Is it possible to use Prodigy by importing it or via an API?

Hi there,

I'm trying to integrate Prodigy into a larger project, and I would like to programmatically interact with prodigy (e.g. starting a labeling server, dumping out its db contents, etc.)

Ideally there would be an interface like:

import prodigy

labeling_server = prodigy.textcat(db='task_a', port=9001, ...)
labeling_server.stop()
labeling_server.dbout(db='task_a', out='/tmp/labels.jsonl')

or

import prodigy

app = prodigy.server(port=9001)

app.textcat(db='task_a') # then I go to localhost:9001/task_a to label it...
app.textcat(db='task_b') # then I go to localhost:9001/task_b to label it...

app.dbout(db='task_a', out='/tmp/labels.json')

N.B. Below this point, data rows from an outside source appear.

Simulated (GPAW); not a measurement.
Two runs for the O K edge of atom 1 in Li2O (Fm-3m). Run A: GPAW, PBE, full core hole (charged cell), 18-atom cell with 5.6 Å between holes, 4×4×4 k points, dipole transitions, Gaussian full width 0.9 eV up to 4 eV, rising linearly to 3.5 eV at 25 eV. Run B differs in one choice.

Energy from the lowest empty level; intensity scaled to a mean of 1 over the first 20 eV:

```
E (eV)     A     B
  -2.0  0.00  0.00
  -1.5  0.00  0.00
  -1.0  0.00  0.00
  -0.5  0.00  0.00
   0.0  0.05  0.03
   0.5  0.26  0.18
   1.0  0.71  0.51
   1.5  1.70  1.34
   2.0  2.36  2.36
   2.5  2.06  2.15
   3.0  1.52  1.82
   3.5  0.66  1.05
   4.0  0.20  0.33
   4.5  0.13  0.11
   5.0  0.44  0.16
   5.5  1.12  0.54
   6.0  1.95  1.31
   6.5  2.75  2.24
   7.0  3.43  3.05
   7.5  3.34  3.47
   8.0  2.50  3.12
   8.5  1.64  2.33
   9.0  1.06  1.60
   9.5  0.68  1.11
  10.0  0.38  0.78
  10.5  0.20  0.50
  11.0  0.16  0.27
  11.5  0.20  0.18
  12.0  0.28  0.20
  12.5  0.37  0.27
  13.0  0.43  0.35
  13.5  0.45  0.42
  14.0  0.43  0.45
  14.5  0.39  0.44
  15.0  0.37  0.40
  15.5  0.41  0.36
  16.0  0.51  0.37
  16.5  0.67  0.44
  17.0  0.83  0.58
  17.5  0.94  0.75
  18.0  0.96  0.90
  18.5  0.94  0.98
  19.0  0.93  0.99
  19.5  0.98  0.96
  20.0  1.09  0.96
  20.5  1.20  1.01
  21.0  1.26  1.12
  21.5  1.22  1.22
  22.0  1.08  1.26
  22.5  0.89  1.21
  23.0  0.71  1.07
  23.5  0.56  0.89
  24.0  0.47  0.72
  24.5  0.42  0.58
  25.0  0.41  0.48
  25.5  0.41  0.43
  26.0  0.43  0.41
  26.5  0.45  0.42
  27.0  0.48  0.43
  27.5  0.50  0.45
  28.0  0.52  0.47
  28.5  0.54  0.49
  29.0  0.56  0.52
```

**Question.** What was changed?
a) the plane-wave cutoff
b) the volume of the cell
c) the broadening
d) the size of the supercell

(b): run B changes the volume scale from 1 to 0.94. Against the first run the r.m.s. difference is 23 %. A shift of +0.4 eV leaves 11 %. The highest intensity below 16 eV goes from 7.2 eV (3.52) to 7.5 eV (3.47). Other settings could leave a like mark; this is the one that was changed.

This way instead of manually starting and restarting prodigy servers from the command line every time I want to label something, I can keep one long-running process.

Is it possible to do this?

Hi! The prodigy.serve function can be used to start a recipe script and the Prodigy server on a given host and port: https://prodi.gy/docs/api-components#serve I've posted about how it works under the hood in this thread. The app is a modern FastAPI app served by uvicorn, and the source of the app.py is shipped with Prodigy. So if you want something custom, you can also always implement your own server.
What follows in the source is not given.